Virgin Galactic has completed a major milestone in the build of the next spaceship in its fleet. The team has placed the Main Oxidizer Tank (MOT) into the fuselage – moving this vehicle a step closer to beginning its flight test program.
The MOT forms part of the structure of the vehicle, connecting the forward and aft part of the spaceship. It also holds the oxidiser for the rocket motor which powers the spaceship to space. The Virgin Galactic rocket motor is a hybrid system which uses a solid fuel along with a liquid oxidiser and holds the record of being the most powerful hybrid rocket motor to be used in crewed flight.
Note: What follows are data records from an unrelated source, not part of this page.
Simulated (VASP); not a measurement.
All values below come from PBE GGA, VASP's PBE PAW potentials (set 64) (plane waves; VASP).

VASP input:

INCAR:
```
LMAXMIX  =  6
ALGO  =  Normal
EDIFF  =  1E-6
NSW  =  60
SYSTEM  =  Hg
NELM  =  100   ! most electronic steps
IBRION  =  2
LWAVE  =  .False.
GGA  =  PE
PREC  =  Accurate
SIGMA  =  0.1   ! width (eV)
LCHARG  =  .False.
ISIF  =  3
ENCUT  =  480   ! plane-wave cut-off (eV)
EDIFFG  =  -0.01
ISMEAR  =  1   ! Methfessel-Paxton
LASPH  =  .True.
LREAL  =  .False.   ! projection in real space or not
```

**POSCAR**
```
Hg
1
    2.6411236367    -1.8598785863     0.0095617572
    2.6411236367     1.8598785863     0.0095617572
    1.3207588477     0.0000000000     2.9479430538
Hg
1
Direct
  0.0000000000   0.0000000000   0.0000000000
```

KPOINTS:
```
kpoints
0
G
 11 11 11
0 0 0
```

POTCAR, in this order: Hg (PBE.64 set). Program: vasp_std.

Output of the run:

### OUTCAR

During a spaceflight, the oxidiser in the MOT allows the solid fuel to burn. “To ignite the rocket motor and burn the fuel an oxidiser is needed,” explains Jose Stevens, Chief Engineer, Propulsion, at The Spaceship Company. “On Earth, most fuel burns using the plentiful supply of oxygen found in the atmosphere, but at very high altitudes and in space, the lack of oxygen means we have to bring an oxidiser along with us to allow the rocket motor fuel to burn and generate the required thrust.”
During the most recent Virgin Galactic spaceflight, the rocket motor burned for a duration of 60 seconds and created enough energy to propel our spaceship, VSS Unity, into space at almost three times the speed of sound.
The Virgin Galactic fleet is being built by its development and manufacturing arm, The Spaceship Company, in Mojave, CA. The team is building and assembling a fleet of spaceships and carrier aircraft for the Virgin Galactic operations in New Mexico. The first SpaceshipTwo, VSS Unity, is progressing through its flight test program with the next two vehicles in course of production.